The Principal Judge Monica Mugenyi presides over the court proceedings via video conferencing. File Photo

Kampala, Uganda | THE INDEPENDENT | The Appeal Division of the East African Court of Justice has set February 24, 2022 as the date to hear the case in which lawyer Male Mabirizi-Kiwanuka is challenging the age limit removal from the Constitution of Uganda.

A hearing notice dated January 17, by the court has already been served to both Mabirizi and the Attorney General.

The case was conferenced in 2021 and both parties filed written submissions which will be highlighted at the hearing in the capital Arusha, Tanzania before a panel of five justices.

“Take notice that the above matter has been fixed for hearing, on Thursday the 24th day of February 2022 at 9:30 am before Honorable Justices: Nestor Kayobera, President (Burundi), Geoffrey Kiryabwire – Vice President (Uganda), Saudah Mjasiri (Tanzania), Anita Mugeni (Rwanda) and Kathurima M’Inoti (Kenya)”, read part of the notice.

Mabirizi petitioned the court challenging the decision by the Constitutional and Supreme Court to uphold the Constitutional Amendment Act 2018. He argued that Act paved the way for scrapping the presidential age limits at 35 years for the lower and 75 years for the upper limit.

Mabirizi first went to the Constitutional Court together with Uganda Law Society and six opposition lawmakers and asked for nullification of the Act on grounds that the bill, which eventually led to the Constitutional Amendment Act 2018 was illegally passed.

The petitioners argued that the process leading to its enactment was marred with several irregularities like violence, bribery, and failure to consult the citizens.

Court also heard that the bill was sent to the Executive for assenting by the then Speaker of Parliament, Rebecca Kadaga well knowing that it had errors like an invalid certificate of compliance among other grounds.

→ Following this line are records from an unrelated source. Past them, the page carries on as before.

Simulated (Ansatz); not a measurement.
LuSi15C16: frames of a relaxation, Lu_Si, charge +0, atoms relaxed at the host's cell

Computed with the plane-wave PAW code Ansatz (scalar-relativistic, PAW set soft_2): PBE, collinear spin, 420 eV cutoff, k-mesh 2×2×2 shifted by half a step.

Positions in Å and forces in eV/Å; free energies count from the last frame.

But the four of the five-member panel of the Constitutional Court judges who included the then Deputy Chief Justice, Alfonse Owiny Dollo, Cheborion Barishaki, Elizabeth Musoke, and Remmy Kasule ruled that the bill in question was passed lawfully. It was only Justice Kenneth Kakuru who differed, arguing that Parliament erred in law for failing to consult citizens.

However, Mabirizi and the Law Society and six opposition MPs were dissatisfied with the ruling and decided to petition the Supreme Court, which also upheld the constitutional court judgment in a split decision of four against three.

Dissatisfied again with this decision, Mabirizi petitioned the East African Court of Justice which later dismissed the legislators’ appeal before it could be heard over late submission.